Excess Roth Contribution
We have a client who needs to remove their 2020 Roth contribution. Client will be removing 7k contribution + 2k earnings. I’m assuming the client will need to pay income taxes on the 2k earnings? The 10% penalty wouldn’t apply as we will have the funds removed by tax deadline of May 17,2021.
Permalink Submitted by Alan - IRA critic on Mon, 2021-05-03 16:58
Removing the excess by the due date eliminates the 6% excise tax, but not the penalty if under 59.5. With a 30% gain on the excess contribution, client may find that paying the excise tax ($420) is actually lower than the ordinary tax and penalty on the gains. If so, client should NOT request a return of the contribution, report the excise tax on Form 5329 for 2020, then simply request a distribution of 7000 by year end. The 2000 of gain can then remain in the Roth, and the 7000 distribution will be non taxable.
There are also other solutions. If client expects 2021 income to allow a Roth contribution for 2021, they could proceed as above, except that the 7000 distribution later in the year could be avoided as the excess amount could then be applied as a 2021 Roth contribution on Form 5329.

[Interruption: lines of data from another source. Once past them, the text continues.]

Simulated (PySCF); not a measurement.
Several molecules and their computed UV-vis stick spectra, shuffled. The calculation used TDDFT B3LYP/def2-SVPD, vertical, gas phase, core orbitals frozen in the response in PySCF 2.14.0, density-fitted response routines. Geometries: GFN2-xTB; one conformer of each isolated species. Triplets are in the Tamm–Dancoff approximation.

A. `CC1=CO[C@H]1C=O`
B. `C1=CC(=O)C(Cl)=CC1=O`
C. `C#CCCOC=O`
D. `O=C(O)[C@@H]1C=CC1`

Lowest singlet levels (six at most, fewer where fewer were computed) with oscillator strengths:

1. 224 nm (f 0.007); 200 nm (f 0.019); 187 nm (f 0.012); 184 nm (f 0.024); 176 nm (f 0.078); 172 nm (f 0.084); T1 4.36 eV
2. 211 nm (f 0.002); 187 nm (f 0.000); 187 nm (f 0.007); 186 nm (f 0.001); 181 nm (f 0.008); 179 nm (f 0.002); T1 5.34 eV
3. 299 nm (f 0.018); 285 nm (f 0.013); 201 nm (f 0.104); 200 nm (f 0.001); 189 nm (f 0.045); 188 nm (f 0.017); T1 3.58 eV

Finally, if client has NO TIRA account, they could do the back door Roth by recharacterizing the excess contribution and earnings as a TIRA contribution, then converting back to Roth. They would owe tax on the 2k of gains, but no penalty and the excise tax is avoided. This gets 9k into the Roth with only 2k taxed.
There is usually multiple solutions to excess contributions once the amount of the gain is determined and is substantial, and that is the case here. All 3 options are roughly the same amount of reporting work, but end up with different tax costs and different amounts preserved in the Roth IRA.